Advantages and Disadvantages of Cloud Computing

Advantages of Cloud Computing


Cost Savings
Perhaps, the most significant cloud computing benefit is in terms of IT cost savings. Businesses, no matter what their type or size, exist to earn money while keeping capital and operational expenses to a minimum. With cloud computing, you can save substantial capital costs with zero in-house server storage and application requirements. The lack of on-premises infrastructure also removes their associated operational costs in the form of power, air conditioning and administration costs. You pay for what is used and disengage whenever you like - there is no invested IT capital to worry about. It’s a common misconception that only large businesses can afford to use the cloud, when in fact, cloud services are extremely affordable for smaller businesses.

Reliability
With a managed service platform, cloud computing is much more reliable and consistent than in-house IT infrastructure. Most providers offer a Service Level Agreement which guarantees 24/7/365 and 99.99% availability. Your organization can benefit from a massive pool of redundant IT resources, as well as quick fail over mechanism - if a server fails, hosted applications and services can easily be transited to any of the available servers.

Manageability
Cloud computing provides enhanced and simplified IT management and maintenance capabilities through central administration of resources, vendor managed infrastructure and SLA backed agreements. IT infrastructure updates and maintenance are eliminated, as all resources are maintained by the service provider. You enjoy a simple web-based user interface for accessing software, applications and services – without the need for installation - and an SLA ensures the timely and guaranteed delivery, management and maintenance of your IT services.

Strategic Edge
Ever-increasing computing resources give you a competitive edge over competitors, as the time you require for IT procurement is virtually nil. Your company can deploy mission critical applications that deliver significant business benefits, without any upfront costs and minimal provisioning time. Cloud computing allows you to forget about technology and focus on your key business activities and objectives. It can also help you to reduce the time needed to market newer applications and services.

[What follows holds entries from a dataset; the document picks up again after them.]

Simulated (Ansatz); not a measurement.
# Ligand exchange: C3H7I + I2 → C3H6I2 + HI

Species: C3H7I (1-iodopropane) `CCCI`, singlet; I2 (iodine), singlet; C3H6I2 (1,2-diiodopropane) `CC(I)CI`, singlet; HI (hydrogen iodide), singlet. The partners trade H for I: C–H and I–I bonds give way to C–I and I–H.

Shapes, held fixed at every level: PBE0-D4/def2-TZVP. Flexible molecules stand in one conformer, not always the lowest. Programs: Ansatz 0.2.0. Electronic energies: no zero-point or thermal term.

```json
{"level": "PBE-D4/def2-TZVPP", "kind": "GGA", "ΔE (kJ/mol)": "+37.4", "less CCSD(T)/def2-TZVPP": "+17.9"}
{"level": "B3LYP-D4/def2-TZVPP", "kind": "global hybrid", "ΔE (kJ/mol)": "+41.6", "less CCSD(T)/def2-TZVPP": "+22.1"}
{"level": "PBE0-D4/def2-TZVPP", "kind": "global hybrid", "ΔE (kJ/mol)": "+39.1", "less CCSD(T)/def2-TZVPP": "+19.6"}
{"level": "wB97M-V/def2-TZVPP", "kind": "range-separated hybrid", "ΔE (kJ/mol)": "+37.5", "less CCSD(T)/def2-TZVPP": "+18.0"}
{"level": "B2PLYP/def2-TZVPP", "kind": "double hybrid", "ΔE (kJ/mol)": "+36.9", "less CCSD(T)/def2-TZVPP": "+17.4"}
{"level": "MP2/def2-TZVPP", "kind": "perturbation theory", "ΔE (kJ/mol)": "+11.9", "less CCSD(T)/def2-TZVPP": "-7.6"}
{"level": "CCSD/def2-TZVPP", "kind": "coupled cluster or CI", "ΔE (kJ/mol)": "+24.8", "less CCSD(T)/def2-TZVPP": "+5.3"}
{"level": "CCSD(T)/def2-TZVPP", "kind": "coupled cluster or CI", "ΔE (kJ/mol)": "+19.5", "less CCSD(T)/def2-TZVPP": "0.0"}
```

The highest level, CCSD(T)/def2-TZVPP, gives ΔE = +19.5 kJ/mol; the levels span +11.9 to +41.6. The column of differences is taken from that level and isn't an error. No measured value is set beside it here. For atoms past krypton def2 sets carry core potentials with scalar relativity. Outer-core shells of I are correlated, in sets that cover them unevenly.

Disadvantages of Cloud Computing



Downtime
As cloud service providers take care of a number of clients each day, they can become overwhelmed and may even come up against technical outages. This can lead to your business processes being temporarily suspended. Additionally, if your internet connection is offline, you will not be able to access any of your applications, server or data from the cloud.

Security
Although cloud service providers implement the best security standards and industry certifications, storing data and important files on external service providers always opens up risks. Using cloud-powered technologies means you need to provide your service provider with access to important business data. Meanwhile, being a public service opens up cloud service providers to security challenges on a routine basis. The ease in procuring and accessing cloud services can also give nefarious users the ability to scan, identify and exploit loopholes and vulnerabilities within a system. For instance, in a multi-tenant cloud architecture where multiple users are hosted on the same server, a hacker might try to break into the data of other users hosted and stored on the same server. However, such exploits and loopholes are not likely to surface, and the likelihood of a compromise is not great.

Vendor Lock-In
Although cloud service providers promise that the cloud will be flexible to use and integrate, switching cloud services is something that hasn’t yet completely evolved. Organizations may find it difficult to migrate their services from one vendor to another. Hosting and integrating current cloud applications on another platform may throw up interoperability and support issues. For instance, applications developed on Microsoft Development Framework (.Net) might not work properly on the Linux platform.

Limited Control
Since the cloud infrastructure is entirely owned, managed and monitored by the service provider, it transfers minimal control over to the customer. The customer can only control and manage the applications, data and services operated on top of that, not the back end infrastructure itself. Key administrative tasks such as server shell access, updating and firmware management may not be passed to the customer or end user.

It is easy to see how the advantages of cloud computing easily outweigh the drawbacks. Decreased costs, reduced downtime, and less management effort are benefits that speak for themselves.